A World Bank report released this week has given Africa the thumbs-up for good governance.

A World Bank report released this week has given Africa the thumbs-up for good governance.

The report, Governance Matters, 2007: Worldwide Governance and Indicators, 1996-2006, finds that a number of African countries have made strides towards reducing corruption and improving governance.

"The hopeful news is that a considerable number of countries, including some in Africa, are showing that it is possible to make significant governance progress in a relatively short period of time," says Daniel Kaufmann, a co-author of the report.

"Such improvements in governance are critical for aid effectiveness and for sustained long-run growth."

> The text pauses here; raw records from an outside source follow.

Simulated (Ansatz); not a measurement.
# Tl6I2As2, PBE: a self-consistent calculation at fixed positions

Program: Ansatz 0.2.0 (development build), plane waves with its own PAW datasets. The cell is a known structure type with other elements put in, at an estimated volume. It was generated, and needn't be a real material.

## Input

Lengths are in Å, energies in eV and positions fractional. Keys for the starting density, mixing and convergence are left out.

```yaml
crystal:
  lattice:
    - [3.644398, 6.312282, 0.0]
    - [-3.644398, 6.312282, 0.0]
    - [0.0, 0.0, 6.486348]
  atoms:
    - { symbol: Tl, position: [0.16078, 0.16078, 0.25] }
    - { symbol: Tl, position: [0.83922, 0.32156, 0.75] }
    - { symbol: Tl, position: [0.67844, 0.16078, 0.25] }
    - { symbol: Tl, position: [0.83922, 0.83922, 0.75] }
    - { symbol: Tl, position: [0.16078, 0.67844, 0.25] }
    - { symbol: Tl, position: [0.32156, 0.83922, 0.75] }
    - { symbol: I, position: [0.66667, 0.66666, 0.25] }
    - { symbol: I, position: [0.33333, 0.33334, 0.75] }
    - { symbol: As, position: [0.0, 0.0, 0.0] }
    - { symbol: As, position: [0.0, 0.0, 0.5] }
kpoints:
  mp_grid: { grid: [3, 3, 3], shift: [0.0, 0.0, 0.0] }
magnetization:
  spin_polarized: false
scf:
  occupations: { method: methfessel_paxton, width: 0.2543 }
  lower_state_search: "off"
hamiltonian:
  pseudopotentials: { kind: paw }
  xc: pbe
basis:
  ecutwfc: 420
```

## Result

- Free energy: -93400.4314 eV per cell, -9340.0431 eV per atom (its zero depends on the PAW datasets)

The report measures governance in 212 countries and territories throughout the world using a comprehensive set of indicators developed over the past decade. The report measures six components of good governance. These include:

l Voice and accountability - measuring the extent to which a country's citizens are able to take part in selecting their government as well as freedom of expression;

l Political stability and absence of violence - measuring perceptions of the likelihood that the government will be destabilised or overthrown by unconstitutional means, including violence and terrorism;

l Government effectiveness - measuring the quality of public services and the degree of its political independence from political pressures, the quality of policy formulation and implementation and the government's credibility as well as commitment to such policies;

l Regulatory quality - measuring the ability of the government to formulate and implement sound policies and regulations that permit and promote private sector development;

l Rule of law - measuring the extent to which agents have confidence and abide by the rules of society, and in particular the quality of contract enforcement, the police, courts, and the likelihood of crime and violence.

l Control of corruption - measuring the extent to which public power is exercised for private gain, including petty forms of corruption, and "capture" of the state by elites and private interests.

Kenya, Niger and Sierra Leone have been identified as countries that have improved their voice and accountability component, which measures citizen participation in government and press freedom.

Algeria and Liberia have strengthened the rule of law, according to the report.

The report also finds that Algeria, Angola, Libya, Rwanda and Sierra Leone are more politically stable. Tanzania was one of only two countries worldwide where progress in combating corruption was judged to be significant.

But the report finds that many African countries still face serious governance challenges.

Not surprisingly, Zimbabwe is identified as one of the countries where the quality of governance has deteriorated.

President Robert Mugabe's response to the current political and economic crises in his country has transgressed most of the dimensions of governance articulated in the report.

For example, the passing of the Access to Information and Protection of Privacy Act (Aippa) and the Public Order and Security Act (Posa) have ensured that there's hardly any free media and hardly any freedom of expression or association to talk about.

The Zimbabwean government has used Aippa to close down all independent newspapers in the country. It also uses Posa to suppress any form of public activity by the opposition.

The violent attacks on the Movement for Democratic Change members and supporters by security police show how Posa has been used to stifle freedom of expression and association.

One cannot talk of the rule of law in a country where the president can appoint hoodlums to impose economically unviable measures and use brute force to do so, as Mugabe has done in imposing the 50percent reduction in prices.

Also, a country where the police have become a law unto themselves when dealing with the ruling party's political opponents, cannot claim to uphold the rule of law.

The recent move by the Zimbabwean government to impose drastic price reductions and the threat to nationalise businesses that question these drastic measures is an indication of that government's inability to "formulate and implement sound policies and regulations that permit and promote private sector development".

It is common knowledge that members of the ruling Zanu-PF party use their political connections for their private interests.

There have been many reports of how senior party officials hoard petrol on their farms only to sell on the black market at much higher prices.

The recent arrest of a Zanu-PF senator, accused of hoarding goods to avoid the price reduction, is a case in point.

That he was arrested is hardly an example of how the government fights corruption but a response to an act of defiance against a government that has lost control.